All of lore.kernel.org
 help / color / mirror / Atom feed
From: Jiaqi Yan <jiaqiyan@google.com>
To: tony.luck@intel.com, naoya.horiguchi@nec.com
Cc: jiaqiyan@google.com, duenwen@google.com, rientjes@google.com,
	 linux-mm@kvack.org, shy828301@gmail.com,
	akpm@linux-foundation.org,  wangkefeng.wang@huawei.com
Subject: [PATCH v1 1/3] mm: memory-failure: Add memory failure stats to sysfs
Date: Mon, 16 Jan 2023 19:39:00 +0000	[thread overview]
Message-ID: <20230116193902.1315236-2-jiaqiyan@google.com> (raw)
In-Reply-To: <20230116193902.1315236-1-jiaqiyan@google.com>

Today kernel provides following memory error info to userspace, but each
has its own disadvantage
* HardwareCorrupted in /proc/meminfo: number of bytes poisoned in total,
  not per NUMA node stats though
* ras:memory_failure_event: only available after explicitly enabled
* /dev/mcelog provides many useful info about the MCEs, but
  doesn't capture how memory_failure recovered memory MCEs
* kernel logs: userspace needs to process log text

Exposes per NUMA node memory error stats as sysfs entries:

  /sys/devices/system/node/node${X}/memory_failure/pages_poisoned
  /sys/devices/system/node/node${X}/memory_failure/pages_recovered
  /sys/devices/system/node/node${X}/memory_failure/pages_ignored
  /sys/devices/system/node/node${X}/memory_failure/pages_failed
  /sys/devices/system/node/node${X}/memory_failure/pages_delayed

These counters describe how many raw pages are poisoned and after the
attempted recoveries by the kernel, their resolutions: how many are
recovered, ignored, failed, or delayed respectively.
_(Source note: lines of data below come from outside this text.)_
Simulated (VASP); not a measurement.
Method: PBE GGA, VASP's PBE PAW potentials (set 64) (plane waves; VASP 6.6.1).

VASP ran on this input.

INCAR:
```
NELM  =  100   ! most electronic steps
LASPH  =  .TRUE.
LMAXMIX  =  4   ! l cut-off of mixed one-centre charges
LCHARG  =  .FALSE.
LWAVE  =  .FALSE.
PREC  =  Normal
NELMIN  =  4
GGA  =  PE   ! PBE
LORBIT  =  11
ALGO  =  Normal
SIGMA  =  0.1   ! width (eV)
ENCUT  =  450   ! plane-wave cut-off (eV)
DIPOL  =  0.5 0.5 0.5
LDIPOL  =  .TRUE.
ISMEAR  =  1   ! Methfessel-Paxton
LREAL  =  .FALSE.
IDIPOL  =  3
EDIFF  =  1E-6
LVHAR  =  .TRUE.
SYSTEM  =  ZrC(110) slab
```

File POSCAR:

The following math holds for the statistics:
* pages_poisoned = pages_recovered + pages_ignored + pages_failed +
                   pages_delayed
* pages_poisoned * PAGE_SIZE = /proc/meminfo/HardwareCorrupted

Acked-by: David Rientjes <rientjes@google.com>
Signed-off-by: Jiaqi Yan <jiaqiyan@google.com>
---
 drivers/base/node.c    |  3 +++
 include/linux/mm.h     |  5 +++++
 include/linux/mmzone.h | 28 ++++++++++++++++++++++++++++
 mm/memory-failure.c    | 35 +++++++++++++++++++++++++++++++++++
 4 files changed, 71 insertions(+)

diff --git a/drivers/base/node.c b/drivers/base/node.c
index faf3597a96da..b46db17124f3 100644
--- a/drivers/base/node.c
+++ b/drivers/base/node.c
@@ -586,6 +586,9 @@ static const struct attribute_group *node_dev_groups[] = {
 	&node_dev_group,
 #ifdef CONFIG_HAVE_ARCH_NODE_DEV_GROUP
 	&arch_node_dev_group,
+#endif
+#ifdef CONFIG_MEMORY_FAILURE
+	&memory_failure_attr_group,
 #endif
 	NULL
 };
diff --git a/include/linux/mm.h b/include/linux/mm.h
index f3f196e4d66d..888576884eb9 100644
--- a/include/linux/mm.h
+++ b/include/linux/mm.h
@@ -3521,6 +3521,11 @@ enum mf_action_page_type {
 	MF_MSG_UNKNOWN,
 };
 
+/*
+ * Sysfs entries for memory failure handling statistics.
+ */
+extern const struct attribute_group memory_failure_attr_group;
+
 #if defined(CONFIG_TRANSPARENT_HUGEPAGE) || defined(CONFIG_HUGETLBFS)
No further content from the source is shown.